Intervenor: Vol 25. No 3 & 4 July-December 2000

CELA succeeds in having Escarpment permit refused

On April 27, 2000, the Niagara Escarpment Commission approved a development permit application to construct a building for public mini-storage units in Sydenham Township, Grey County. The land in question is located at the base of the Niagara Escarpment. Development on the Niagara Escarpment and land in its vicinity is governed by the Niagara Escarpment Planning and Development Act (NEPDA). This legislation was enacted in recognition of the natural significance of the Escarpment with the goal of maintaining the area as a continuous natural environment. The Act is implemented through the Niagara Escarpment Plan. Included among the Plan's objectives is the maintenance and enhancement of the open landscape character of the Niagara Escarpment.
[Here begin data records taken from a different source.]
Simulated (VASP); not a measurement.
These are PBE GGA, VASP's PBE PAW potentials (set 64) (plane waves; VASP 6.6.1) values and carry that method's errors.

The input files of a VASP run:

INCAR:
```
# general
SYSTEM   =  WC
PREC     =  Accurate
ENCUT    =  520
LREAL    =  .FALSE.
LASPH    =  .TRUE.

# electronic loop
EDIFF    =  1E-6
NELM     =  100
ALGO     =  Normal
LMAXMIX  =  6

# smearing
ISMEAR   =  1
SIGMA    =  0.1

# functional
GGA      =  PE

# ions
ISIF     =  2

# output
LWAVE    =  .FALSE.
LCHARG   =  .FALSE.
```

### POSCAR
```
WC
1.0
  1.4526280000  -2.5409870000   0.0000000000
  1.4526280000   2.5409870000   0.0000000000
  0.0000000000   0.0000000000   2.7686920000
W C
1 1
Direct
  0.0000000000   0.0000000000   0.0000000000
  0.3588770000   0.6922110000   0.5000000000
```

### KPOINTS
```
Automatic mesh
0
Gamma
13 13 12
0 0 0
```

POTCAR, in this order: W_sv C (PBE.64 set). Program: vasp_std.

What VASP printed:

The subject lot is designated Escarpment Rural Area in the Niagara Escarpment Plan (this designation is less restrictive than the Escarpment Natural and Escarpment Protection Area designations). Under the Plan, certain restrictions are placed on the development within each land use designation in the Plan. Commercial and industrial development is permitted in the Escarpment Rural Area if it serves the agricultural and rural community and if it is small-scale. Development may also be permitted if it is an expansion of an existing use.

Concerned that the proposed development failed to satisfy these requirements, and that the granting of the permit by the Niagara Escarpment Commission would set a damaging precedent, the Coalition on the Niagara Escarpment (CONE), represented by CELA, appealed the Niagara Escarpment Commission's decision. CONE is an umbrella group of twenty-four environmental and community organizations focussed on protecting the Niagara Escarpment.

At the hearing, CONE argued that further development of the subject property would be inconsistent with the goals of the NEPDA and the Niagara Escarpment Plan. In particular, higher density development, with its attendant traffic, parking and signs, would detract from the open landscape and natural environment character of the area. Such developments are intended to locate within urban areas of the Plan, not in the countryside.

In addition, CONE argued that the proposed land use failed to satisfy the requirements set out in the Niagara Escarpment Plan. This analysis was supported by the Niagara Escarpment Commission planning staff's report regarding the application. That report recommended the refusal of the permit, stating that in order to permit the proposed development, the area would need to be re-designated as a Minor Urban Centre through amendments to the Niagara Escarpment Plan and the local Official Plan.

CONE further suggested that given that the Niagara Escarpment Commission had considered the same issue regarding this property on several prior occasions, and had refused those applications, the continued use of the Commission's time and resources on the subject constituted an abuse of process.

Several local residents attended the hearing and three spoke against the proposed development. Citizens were concerned about the density of development in the area as well as negative effects on the Escarpment Rural Area as a buffer zone.

In his recommendation to the Minister of Natural Resources, Hearing Officer David Hutcheon confirmed that the proposed development does not meet the test for permitted uses under the Niagara Escarpment Plan, and fails to meet the objectives of the NEPDA. It should therefore be refused. On October 10, 2000, the Honourable John Snobelen, Minister of Natural Resources, adopted Mr. Hutcheon's recommendation and directed that the Niagara Escarpment Commission not issue a development permit.